I think it was a rule during the early days of movies and television that the good guys had to always win in the end.  I remember seeing some classics like Orwell's "Animal Farm" and Thornton Wilder's "Our Town" where the ending was changed for the movie version.  I can see it if the story was originally written for a movie, but to take something famous and change it like that seems to be an insult to the intelligence of the viewers.  I wasn't crazy about cartoons as a kid for that very reason, well that and the rampant anthropomorphism.

Disney started out in that culture but, looking back on it, I think he was partly responsible for the eventual segueing away from it.  I remember crying in disbelief when Davy Crocket went down swinging at the Alamo.  I kept waiting for the part where he pulls off a miracle save at the last minute, but it never came.  By the time I saw "The Great Locomotive Chase", I had become sufficiently desensitized that it didn't bother me too much when the good guys failed in their mission.  It was history after all, and to change history just to make a happy ending would be kind of a travesty.

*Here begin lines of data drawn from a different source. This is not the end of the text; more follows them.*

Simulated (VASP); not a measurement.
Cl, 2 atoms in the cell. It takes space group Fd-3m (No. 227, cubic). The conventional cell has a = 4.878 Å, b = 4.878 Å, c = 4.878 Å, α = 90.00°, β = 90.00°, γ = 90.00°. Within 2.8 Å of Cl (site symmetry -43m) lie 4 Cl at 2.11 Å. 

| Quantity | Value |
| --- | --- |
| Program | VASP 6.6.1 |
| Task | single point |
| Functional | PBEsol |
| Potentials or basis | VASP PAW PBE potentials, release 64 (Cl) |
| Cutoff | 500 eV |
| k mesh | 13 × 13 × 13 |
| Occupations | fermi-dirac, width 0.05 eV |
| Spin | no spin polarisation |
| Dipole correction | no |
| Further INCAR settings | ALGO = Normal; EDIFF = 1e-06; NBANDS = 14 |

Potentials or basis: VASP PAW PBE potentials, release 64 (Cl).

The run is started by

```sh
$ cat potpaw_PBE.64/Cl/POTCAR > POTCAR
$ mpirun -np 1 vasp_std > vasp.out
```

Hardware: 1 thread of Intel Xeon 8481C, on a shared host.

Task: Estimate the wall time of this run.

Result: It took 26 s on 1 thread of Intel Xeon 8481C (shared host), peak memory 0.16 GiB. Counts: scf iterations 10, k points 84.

Love him or hate him, there's no denying that Walt Disney was an icon of American pop culture.  I liked some of his stuff, and dismissed most of the rest as childish nonsense, all except for "Bambi".  Now that one wasn't just factually inaccurate, it was downright subversive.  To this day, another popular term for anthropomorphism is "Bambi-ism".

Well, only one more sub-zero night and then the temps are supposed to return to normal for this time of year.  Our gas furnace is still chugging long, and it seems to be complaining less often than it did a week ago.  Maybe it was just spoiled by 18 years of being subsidized by the wood furnace and now is learning to stand up and take it like a man.  How's that for anthropomorphism?